The Democratic presidential field could soon add another heavyweight anti-Wall Street populist: Sen. Sherrod Brown, fresh off a convincing reelection victory in right-trending Ohio, confirmed Monday that he is considering entering the race. 

Brown would join what’s shaping up to be a historically crowded Democratic field, and one that looks likely to include Sen. Elizabeth Warren (D-Mass.), a fellow antagonist of financial giants and member of the Senate Banking Committee. Brown, the top Democrat on the panel, told he plans to discuss the move with his family over the holidays. 

His reelection by six points in a perennial swing state that President Trump carried by eight points in 2016 has reignited speculation about his national ambitions. It helps that Brown appeared to cruise even as other Ohio Democrats floundered: Richard Cordray, with similar bona fides as the former director of the Consumer Financial Protection Bureau, lost his gubernatorial bid by four points; House candidates failed to flip a single Republican seat; and they lost a state Senate seat. 

Brown in his interview said he has heard from an “overwhelming” number of people telling him to consider a run. And he said his reelection campaign’s message of worker empowerment offers a playbook for national Democrats. “My message clearly appeals to Democrats, Republicans and independents,” he said. “We showed you can get votes by being authentic and standing up for workers. People in Washington don't understand the dignity of work.”

Brown’s campaign — emphasizing the need to protect health care coverage and shore up workers’ pensions, railing against what he framed as a regressive Republican tax cut, while continuing to underline his opposition to free trade deals — was emblematic of his lunch-bucket approach over 12 years in the Senate. And it likely formed the spine of a national run, should he make one. 

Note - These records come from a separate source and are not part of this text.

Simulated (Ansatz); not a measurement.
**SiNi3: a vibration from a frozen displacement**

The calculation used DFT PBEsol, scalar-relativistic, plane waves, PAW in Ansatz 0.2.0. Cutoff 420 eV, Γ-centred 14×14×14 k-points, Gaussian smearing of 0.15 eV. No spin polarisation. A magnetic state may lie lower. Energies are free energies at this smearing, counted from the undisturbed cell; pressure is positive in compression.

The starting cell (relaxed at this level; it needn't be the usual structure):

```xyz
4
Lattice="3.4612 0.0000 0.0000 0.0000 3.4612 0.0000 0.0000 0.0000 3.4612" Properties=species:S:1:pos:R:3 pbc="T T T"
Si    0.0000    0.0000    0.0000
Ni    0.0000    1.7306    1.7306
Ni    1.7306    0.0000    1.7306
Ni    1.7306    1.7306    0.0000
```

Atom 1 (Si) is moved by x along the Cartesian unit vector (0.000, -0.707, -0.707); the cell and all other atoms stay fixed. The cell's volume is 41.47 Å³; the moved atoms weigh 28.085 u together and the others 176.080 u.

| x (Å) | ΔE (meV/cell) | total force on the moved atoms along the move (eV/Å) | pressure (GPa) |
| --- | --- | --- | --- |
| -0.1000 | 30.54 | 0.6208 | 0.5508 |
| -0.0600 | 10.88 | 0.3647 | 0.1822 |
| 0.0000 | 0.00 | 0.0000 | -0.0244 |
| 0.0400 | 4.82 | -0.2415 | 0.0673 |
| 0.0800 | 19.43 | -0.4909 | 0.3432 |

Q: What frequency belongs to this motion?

But it wasn’t Brown’s message alone that lifted him to victory. His $27.7 million war chest was the biggest of any Democratic campaign in Ohio’s history. His opponent, Rep. Jim Renacci, had some unique flaws, including having to defend borrowing a strip-club owner’s private jet to meet with faith leaders late in the campaign. Plus, Brown’s winning margin, while comfortable, was tighter than polls predicted; his victory map doesn’t reveal a sea of blue. He only won 16 of the state’s 88 counties. 

Yet a closer look at Tuesday's results reveal Brown showed strength by limiting his losses in rural conservative strongholds. Ohio political watchers say that performance helps explain how Brown secured roughly 281,000 more votes than Cordray — and roughly 100,000 more than Mike DeWine, the Republican who won the governor’s race. “The difference between [Brown and Cordray] is much larger in places where Democrats don’t do well,” said one national Democratic strategist with experience working on Ohio campaigns. 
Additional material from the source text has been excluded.